It’s another Man vs. Machine topic – can computer software really help you create the perfect resume? Here’s a review of two online software tools designed to help you with your resume.
Rezscore.com is an online application that allows a user to upload their resume as a Word document to submit through a sophisticated program that analyzes the content based on several metrics and gives you a grade. The website says the metrics come from hiring managers, certified resume writers, and HR Directors which is a pretty good mix of the kind of people you’d want to judge resumes. I have helped many people with their resumes over the years and trends have changed over time and there is still much debate on best practices for certain parts of a resume. For instance, across the board, expert resume writers, HR Directors, and Hiring Managers all still have different views on whether or not an address should be on the resume, whether you should have an objective, the best way to format, or even factors such as how the resume is designed. A Graphic Designer’s resume is likely to look completely different and may use color, and some subtle creative graphics or include a personal logo whereas an MBA graduate will likely have the same ol’ headline, summary, and quantifiable results written in their experience section. That being said, I don’t know how the software would account for differences in industries and am not convinced that it does.
When I submitted several resumes through the software, it gave different results. Ironically, a resume that had helped a student of mine get multiple interviews was rated as a D whereas another resume that wasn’t nearly as well targeted and designed got a B-. I even took a resume and modeled it after the sample “A” resume the website has in it’s demo section and that turned the resume from a B- to a D making it worse. After all this, I still think the tool is very helpful. It gives some good feedback and provides feedback on three metrics including brevity, impact, and depth. Ironically, the site prompts you to pay for their service to review your resume in more depth so you have to be somewhat skeptical of a tool designed for profit. I do think it is worth using to get some quick feedback but ultimately, if you have access to a Career Coach, have an expert, qualified professional review your resume. I give rezscore a B- because it is a good tool that forces resume writers to strive for a better advertisement and it does give good advice but it can’t account for all variables.

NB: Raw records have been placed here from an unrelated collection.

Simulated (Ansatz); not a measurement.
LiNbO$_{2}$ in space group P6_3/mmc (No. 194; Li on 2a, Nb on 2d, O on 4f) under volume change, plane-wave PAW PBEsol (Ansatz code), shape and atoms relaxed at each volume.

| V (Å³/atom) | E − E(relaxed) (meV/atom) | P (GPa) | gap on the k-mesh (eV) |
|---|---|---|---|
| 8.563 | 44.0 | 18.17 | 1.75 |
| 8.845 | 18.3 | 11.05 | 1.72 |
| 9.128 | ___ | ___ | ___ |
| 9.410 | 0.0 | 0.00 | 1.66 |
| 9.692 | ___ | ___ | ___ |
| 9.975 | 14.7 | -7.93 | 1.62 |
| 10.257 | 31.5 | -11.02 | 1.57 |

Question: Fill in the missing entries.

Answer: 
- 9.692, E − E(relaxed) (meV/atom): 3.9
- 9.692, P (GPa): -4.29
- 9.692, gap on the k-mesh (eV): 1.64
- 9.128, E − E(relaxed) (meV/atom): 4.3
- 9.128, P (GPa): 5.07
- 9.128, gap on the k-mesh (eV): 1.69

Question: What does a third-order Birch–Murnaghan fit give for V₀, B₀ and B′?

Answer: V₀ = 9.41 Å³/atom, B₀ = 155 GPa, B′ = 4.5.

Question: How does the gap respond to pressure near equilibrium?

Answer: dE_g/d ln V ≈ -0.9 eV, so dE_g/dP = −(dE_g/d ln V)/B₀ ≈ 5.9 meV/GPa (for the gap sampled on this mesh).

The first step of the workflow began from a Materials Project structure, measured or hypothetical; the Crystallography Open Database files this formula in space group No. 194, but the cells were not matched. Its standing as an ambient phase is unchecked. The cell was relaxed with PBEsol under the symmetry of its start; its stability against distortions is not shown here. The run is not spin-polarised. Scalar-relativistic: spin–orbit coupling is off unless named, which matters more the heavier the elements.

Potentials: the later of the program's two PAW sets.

What do you think of rezscore?
Resunate is an online tool that claims to help you focus your resume toward a specific position. The idea that software can automate the process of helping an individual target their resume toward the needs of a specific job sounded unbelievable to me! This is perhaps one of the most challenging aspects of writing a resume and the decision-making process that one needs to go through to decide what to include in their resume and what to exclude is complex. Moreover, what words you choose and how you layout your information are other decisions that need to be made beyond deciding what to include and eliminate. I tried the software and something I thought was immediately cool was that you could upload your resume or upload your LinkedIn profile so that you didn’t have to create a resume from scratch again in the software system which can be a tedious task. This part was easy enough. I then cut and pasted a job description into the software so that it could help me target my existing resume for the job. The system analyzed the information and when it was done, I was thoroughly disappointed.
The system did a horrible job of identifying what to eliminate and what to keep and didn’t seem to have a sophisticated enough analysis mechanism to make better decisions. For instance, when employers review resumes, they may see something such as an accomplishment that isn’t directly related to the needs of the job but may imply a transferable skill extremely valuable. The software didn’t make such decisions resulting in poor suggestions of what to eliminate. As a Career Coach, what worries me about this software is that a less experienced person may rely on the choices being made by the software resulting in a resume that isn’t as effective as it could be. The software concept is good but in this case, I believe it is poorly executed.
I do not recommend resunate. What do you think of it?